A major NASA research paper has provided fresh insight into one of science’s enduring mysteries: where Earth’s vast oceans came from. By studying ancient lunar soil samples from the Apollo missions, scientists have found that late water delivery by meteorites — long considered a chief source of Earth’s water — likely contributed only a small fraction of our planet’s total water inventory.
The findings, published in the Proceedings of the National Academy of Sciences, come from a detailed analysis of the Moon’s regolith — the dusty layer of soil and broken rock that covers the lunar surface. Because the Moon lacks a dynamic crust and atmosphere like Earth’s, it has preserved a multibillion-year record of impacts that have also affected our planet.
How the Study Was Done
Researchers, including Tony Gargano of NASA’s Johnson Space Center and the Lunar and Planetary Institute, used a novel oxygen isotope analysis to distinguish between material that was part of the original lunar surface and material brought by impacts. Oxygen is the most abundant element in planetary rocks, and its isotope “fingerprints” remain stable even after extreme events like meteorite impacts.

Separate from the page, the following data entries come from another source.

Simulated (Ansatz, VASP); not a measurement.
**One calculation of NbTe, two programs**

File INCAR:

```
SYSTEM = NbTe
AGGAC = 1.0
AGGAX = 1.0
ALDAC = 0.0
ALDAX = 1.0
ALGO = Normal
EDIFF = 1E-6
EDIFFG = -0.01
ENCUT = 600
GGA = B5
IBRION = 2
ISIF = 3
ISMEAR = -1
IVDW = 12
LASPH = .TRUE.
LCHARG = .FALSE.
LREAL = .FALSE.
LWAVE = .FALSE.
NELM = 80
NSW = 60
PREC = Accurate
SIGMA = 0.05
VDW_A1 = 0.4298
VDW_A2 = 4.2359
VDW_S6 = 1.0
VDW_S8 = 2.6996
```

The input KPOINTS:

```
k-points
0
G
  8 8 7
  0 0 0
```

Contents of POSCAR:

By interpreting these isotope signatures in Apollo lunar soil samples, the team was able to estimate how much water-carrying material was delivered to the Earth–Moon system over billions of years. Even after scaling up the Moon’s record by roughly 20 times to account for Earth’s larger impact rate, the total water delivered by meteorites amounts to only a small percentage of Earth’s oceans.
Challenging the Meteorite-Delivery Theory
For decades, many scientists believed that a wave of water-rich asteroids and comets during the early solar system’s Late Heavy Bombardment — between about 4.1 and 3.8 billion years ago — delivered much of Earth’s water to the young planet. This idea drew support from earlier studies suggesting that some comets and certain types of asteroids contained water with isotopic compositions similar to Earth’s oceans.
However, the new NASA results indicate that even if Earth endured an intense bombardment of carbonaceous meteorites, the amount of water these bodies could have supplied was limited. According to co-author Justin Simon, the study doesn’t rule out any contribution from meteorites, but it makes it very difficult for meteorite delivery to be the dominant source of the water in Earth’s oceans.
What This Means for Earth’s Water Puzzle
If late-arriving meteorites were not the primary water suppliers, researchers must look elsewhere to explain how Earth became so water-rich:
Early Accretion Sources
One possibility is that water was present in the building blocks of the planet itself. Studies of ancient meteorites and early solar system materials suggest that some planetesimals — the small bodies that coalesced to form Earth — may have contained water from the very beginning, carrying it into the planet’s interior as it formed.
Deep Earth Sources
Another idea supported by some geochemical research is that significant amounts of water came from within Earth’s interior, released through volcanic outgassing during the planet’s early evolution. This deep water model posits that water may have been locked into minerals in Earth’s mantle and later released as surface water.
Comets and Other Bodies
Although the new study limits the contribution of meteorites, some comets and asteroids — particularly those from the outer solar system — have water with isotopic signatures similar to Earth’s oceans. These bodies may still have played a role earlier in Earth’s history, before or during planetary accretion.
Why the Moon Matters
The Moon acts as a natural archive of impact history because its surface has remained relatively unchanged for billions of years. By studying lunar samples, scientists can trace which types of objects bombarded the Earth–Moon system, what materials they carried, and how that record compares to what we observe on Earth today.
The oxygen isotope technique used in this study provides a clearer way of identifying impactor material in the lunar soil, overcoming difficulties with traditional methods that can be skewed by repeated impacts and surface reworking.
Broader Implications
This research not only reshapes our understanding of Earth’s water origins but also affects how scientists think about water on other rocky planets and moons. By better understanding where planetary water comes from — whether from initial building materials, impacts, or internal processes — researchers can refine models of planet formation and assess the potential for oceans on other worlds.
The study highlights the value of preserved extraterrestrial records, like lunar regolith, and anticipates that new samples collected by future missions (such as NASA’s Artemis program) will provide even deeper insight into the early history of water in the Earth–Moon system and beyond.
In Summary
- A new NASA study using Apollo lunar soil samples shows meteorites could only have delivered a tiny fraction of Earth’s water over the last ~4 billion years.
- High-precision oxygen isotope analysis of lunar regolith offers a clearer picture of impactor composition than older methods.
- These results challenge the idea that late meteorite bombardment was the main source of water and point researchers toward early accretion, internal processes, or other bodies as key contributors.